Then around 2016 or so, I was interested in CRPGs for the first time in a decade and wanted to see what the latest and greatest was, and the fiction and gameplay of Pillars of Eternity both failed to grab me. I don’t think I could even point to something bad about it, it’s just one of those games I couldn’t care about, and now that I know more about the lineage of CRPGs, if I were to pick one one that’s 8+ years old I’d go with almost anything but Pillars.

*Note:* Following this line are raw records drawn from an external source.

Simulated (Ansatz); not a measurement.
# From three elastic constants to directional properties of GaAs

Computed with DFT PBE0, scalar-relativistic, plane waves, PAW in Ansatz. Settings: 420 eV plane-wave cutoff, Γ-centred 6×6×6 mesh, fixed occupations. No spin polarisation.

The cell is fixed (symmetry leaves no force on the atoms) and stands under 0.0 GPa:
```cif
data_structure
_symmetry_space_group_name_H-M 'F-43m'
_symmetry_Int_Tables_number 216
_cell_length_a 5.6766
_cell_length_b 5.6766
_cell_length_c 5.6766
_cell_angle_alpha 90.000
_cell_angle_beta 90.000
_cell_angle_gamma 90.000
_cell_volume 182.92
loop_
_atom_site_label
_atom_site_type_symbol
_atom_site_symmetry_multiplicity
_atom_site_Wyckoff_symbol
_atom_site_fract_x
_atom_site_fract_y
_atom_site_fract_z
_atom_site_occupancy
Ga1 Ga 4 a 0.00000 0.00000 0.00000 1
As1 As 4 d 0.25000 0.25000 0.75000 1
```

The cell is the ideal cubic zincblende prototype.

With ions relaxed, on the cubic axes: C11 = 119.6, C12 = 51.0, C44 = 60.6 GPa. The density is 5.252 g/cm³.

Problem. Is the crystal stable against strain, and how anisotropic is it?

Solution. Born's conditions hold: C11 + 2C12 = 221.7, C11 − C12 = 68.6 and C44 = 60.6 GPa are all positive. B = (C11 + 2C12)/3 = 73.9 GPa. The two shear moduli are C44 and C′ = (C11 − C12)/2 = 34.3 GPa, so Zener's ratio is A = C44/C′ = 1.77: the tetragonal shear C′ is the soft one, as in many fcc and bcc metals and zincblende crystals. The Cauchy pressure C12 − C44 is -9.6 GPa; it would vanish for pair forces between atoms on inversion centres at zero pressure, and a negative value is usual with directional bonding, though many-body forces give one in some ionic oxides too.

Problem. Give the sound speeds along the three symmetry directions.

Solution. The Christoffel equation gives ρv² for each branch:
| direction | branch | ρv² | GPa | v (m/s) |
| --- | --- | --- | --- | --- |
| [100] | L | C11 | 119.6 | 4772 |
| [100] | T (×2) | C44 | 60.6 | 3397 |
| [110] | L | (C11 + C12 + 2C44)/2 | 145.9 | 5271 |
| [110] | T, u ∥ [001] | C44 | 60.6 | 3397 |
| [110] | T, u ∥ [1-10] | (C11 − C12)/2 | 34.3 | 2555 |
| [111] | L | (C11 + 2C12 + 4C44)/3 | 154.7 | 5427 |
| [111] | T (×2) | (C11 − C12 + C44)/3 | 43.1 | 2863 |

I gotta go with one of the first games I got on Steam (was it free?) -Half Life. One of them classics, a before and after in game history, yet… I have started it more than a handful of times over the years; I tried skipping to the second one, and even got Black Mesa, the fan made HD remake… It just doesn’t hold my interest. Nothing about it does. It’s an aggressively dull universe riddled with what feel like archaic limitations and the star of the show seem to be these semi interactive scripted moments which I don’t care for at all. I understand its significance, but a lot of what it innovated on are things that aren’t super interesting to me even in new games, so I can’t ever muster the enthusiasm to keep going.
Honestly this is probably a huge part of my disconnect with Obsidian, especially in relation to Bioware, as it’s the character writing that I’m often most interested in when it comes to western RPGs. That’s never particularly been one of Obsidian’s strengths, and the strengths they do have I’m not particularly interested in
I have heard some folks over the years say they bounce off of Pillars of Eternity while being able to enjoy the sequel, but I’ve never been the sort of person who can jump in to a sequel when the first game is also sitting in my library and/or easily-accessible
My white whale is probably… The Legend of Zelda: The Wind Waker.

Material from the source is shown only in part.